Cary Fukunaga
Cary Joji Fukunaga graduated from the University of California Santa Cruz. His film work as a writer, director, and cinematographer has taken him around the world, from the Arctic Circle to Haiti and West Africa. He has received several prestigious grants, including a 2008 USA Rockefeller Foundation Fellowship; the John H. Johnson Film Award; and a 2005 Princess Grace Foundation Fellowship. He also received, in 2007, a Katrin Cartlidge Foundation Bursary. Mr. Fukunaga wrote and directed the short film Victoria para Chino, which screened at the 2005 Sundance Film Festival. It was honored with over two dozen international awards, including a Student Academy Award and an honorable mention from BAFTA's Los Angeles chapter. An MFA candidate from New York University's Graduate Film Program, Mr. Fukunaga marks his feature film writing and directing debut with Sin Nombre.

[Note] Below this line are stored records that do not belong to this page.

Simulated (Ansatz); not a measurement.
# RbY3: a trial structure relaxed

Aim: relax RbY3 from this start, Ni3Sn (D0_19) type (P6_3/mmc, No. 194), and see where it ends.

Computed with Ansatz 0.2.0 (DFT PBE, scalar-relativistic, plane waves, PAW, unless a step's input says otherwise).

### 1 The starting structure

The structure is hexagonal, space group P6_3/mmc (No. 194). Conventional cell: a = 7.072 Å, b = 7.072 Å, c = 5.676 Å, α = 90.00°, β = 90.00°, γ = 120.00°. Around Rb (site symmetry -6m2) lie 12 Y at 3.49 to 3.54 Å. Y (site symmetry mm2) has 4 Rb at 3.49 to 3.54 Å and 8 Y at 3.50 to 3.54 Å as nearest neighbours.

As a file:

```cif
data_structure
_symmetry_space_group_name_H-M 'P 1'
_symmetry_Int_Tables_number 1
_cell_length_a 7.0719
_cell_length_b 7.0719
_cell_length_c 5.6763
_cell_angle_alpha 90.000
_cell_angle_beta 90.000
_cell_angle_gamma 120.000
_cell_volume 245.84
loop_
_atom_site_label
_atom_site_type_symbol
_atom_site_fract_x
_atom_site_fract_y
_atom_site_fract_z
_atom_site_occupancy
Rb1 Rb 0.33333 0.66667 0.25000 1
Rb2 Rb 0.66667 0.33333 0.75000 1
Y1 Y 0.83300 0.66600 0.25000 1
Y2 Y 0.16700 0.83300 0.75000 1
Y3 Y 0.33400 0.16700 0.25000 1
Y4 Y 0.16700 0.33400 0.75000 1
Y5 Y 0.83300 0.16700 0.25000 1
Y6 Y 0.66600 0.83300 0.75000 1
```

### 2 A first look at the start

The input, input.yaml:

CARY FUKUNAGA'S FIVE FAVORITE WESTERNS
1. |
Butch Cassidy and the Sundance Kid
My dad showed me this one on Beta and we all sat around and watched it. I was singing “Raindrops Keep Fallin’ on my Head” the rest of the week. This movie will never get old and the threesome dynamic is something I'm still trying to figure out how to redo with out being a blatant hack copy.
2. |
Little Big Man
My step-dad introduced me to this one and I ended up wearing out the VHS tape from watching it over and over again. The tragedies and adventures he survived made me realize growing up in the Bay Area wasn't all that exciting.
3. |
The Good, the Bad and the Ugly
It's Sergio Leone, with an Ennio Morricone score, and Clint Eastwood being his best badass self. Something which (I'm guessing) every Western thereafter admittedly or secretly measured themselves against.
4. |
Tombstone
I still drop Doc Holliday lines in everyday life. And am still waiting for a chance to tell somebody "I'm your huckleberry." The shootout at the O.K. Corral is awesome in this version -- no one was hitting anyone and yet they were only 15 feet apart.
5. |
Dances With Wolves
Does this count as a Western? I'm just going to include it because I think it was an amazing film, and I think it was around this film that I realized filmmaking was what I wanted to do for a grown up job. And although it ends up being about two white people who fall in love, I think it still stands as a special and incredibly well crafted window into the beginning of how the West was lost.